Driving while Black? Lawyer files complaint after he was handcuffed during traffic stop in Montreal
MONTREAL -- A Laval lawyer is filing a complaint with the police ethics commissioner after he says he was handcuffed in front of his teenaged daughter during what should have been a routine traffic stop in Montreal.
“I’ve been reliving it in my head constantly, even at night in bed.” said Kwadwo Yeboah. “I’m like, ‘Anything could have happened.’”
On Thursday night at 6:30 p.m., Yeboah picked up his daughter in Montreal and was driving her home in his wife’s Mercedes.
They were stopping in Chinatown to pick up dinner.
Yeboah said his daughter was on the phone when a Montreal police officer pulled him over.
“The first question that he asks me [was], ‘Where are you going?’ I said.

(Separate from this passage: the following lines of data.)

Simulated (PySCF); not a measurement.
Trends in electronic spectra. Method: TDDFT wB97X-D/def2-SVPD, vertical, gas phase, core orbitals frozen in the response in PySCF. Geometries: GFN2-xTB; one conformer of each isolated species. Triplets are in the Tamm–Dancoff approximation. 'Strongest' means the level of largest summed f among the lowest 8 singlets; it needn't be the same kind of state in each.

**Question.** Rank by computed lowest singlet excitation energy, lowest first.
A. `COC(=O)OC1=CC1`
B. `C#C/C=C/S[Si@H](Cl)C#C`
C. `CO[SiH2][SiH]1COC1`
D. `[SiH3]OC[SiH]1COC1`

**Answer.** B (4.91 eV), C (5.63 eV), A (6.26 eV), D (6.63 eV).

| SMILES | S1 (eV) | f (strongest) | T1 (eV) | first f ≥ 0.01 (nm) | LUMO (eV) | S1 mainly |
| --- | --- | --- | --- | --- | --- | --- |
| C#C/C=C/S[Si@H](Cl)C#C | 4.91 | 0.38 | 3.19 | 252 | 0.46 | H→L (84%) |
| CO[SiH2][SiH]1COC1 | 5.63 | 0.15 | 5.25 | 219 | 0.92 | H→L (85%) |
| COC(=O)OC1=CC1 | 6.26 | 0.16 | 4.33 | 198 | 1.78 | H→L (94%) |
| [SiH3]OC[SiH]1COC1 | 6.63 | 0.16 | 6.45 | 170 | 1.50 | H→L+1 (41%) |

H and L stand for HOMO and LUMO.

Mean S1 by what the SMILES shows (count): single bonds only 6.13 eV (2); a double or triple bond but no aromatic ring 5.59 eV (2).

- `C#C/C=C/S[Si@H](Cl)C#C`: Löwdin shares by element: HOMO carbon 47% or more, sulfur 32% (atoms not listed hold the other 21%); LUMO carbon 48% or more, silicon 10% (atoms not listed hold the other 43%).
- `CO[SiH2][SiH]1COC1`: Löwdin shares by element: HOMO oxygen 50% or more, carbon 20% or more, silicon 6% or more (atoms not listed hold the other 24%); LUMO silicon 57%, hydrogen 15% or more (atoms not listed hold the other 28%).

Yeboah said he told police he was heading to a nearby restaurant with his daughter.
“‘Whose car is this?’ [he said]. I’m like, ‘It’s my wife’s car,’” recalled Yeboah.
The officer asked for the lawyer’s papers. Yeboah handed over his driver’s licence, but had trouble finding his registration.
The officer went back to his patrol car, at which point Yeboah found the document.
“So I opened my door, turned around, I did one step, [and] he grabbed my right hand, twisted it, my phone fell and he said, ‘You’re under arrest for giving me a fake driver’s licence,’” he said.
At that point, Yeboah said his daughter got out of their car and asked what was going on.
“I told her, ‘Kenya, record record record!’ And they’re telling her, ‘No, no, go back into the car and sit down. If not, you will get into trouble,’” Yeboah said. “She’s standing not knowing what to do, listen to me or the cops. She goes back to the car, I see her crying on the phone with her mom.”
Yeboah was handcuffed and placed into the police car for 15 minutes. He said officers started going through his phone.
“I tell them, ‘Hey, you cannot search my stuff like that, it’s covered by solicitor-client privilege, I’m a lawyer, you know, you can’t do that,’ and they started to laugh,” he recalled.
He said police then went through his wallet and saw cards that identified him as a member of the bar association.
“They came back to the car and he tells me, ‘Listen, if you’re not too mad, we’re going to remove the handcuffs’ and I asked them, ‘Don’t you feel I have the right to be mad?’” he said.
Yeboah said police proceeded to give him a $490 ticket for driving while having a cell phone. I was thinking, ‘All this for that? What happened with the fake driver’s licence? All of a sudden it’s gone,’” he said.
Yeboah said he believes it was a case of driving while Black.
“If I was a white person, this wouldn’t have happened,” he said. “Even if you suspected I was using my phone, how do we go from there to being handcuffed for 15 minutes? I have colleagues at work who tell me they were driving with a licence with a suspended license, and the cop came to their car and was greeted with “hey, how are you?’
Montreal police say they don’t comment on individual cases, but if anyone feels they were mistreated by police, they can file a complaint.
Yeboah said that’s what he intends to do.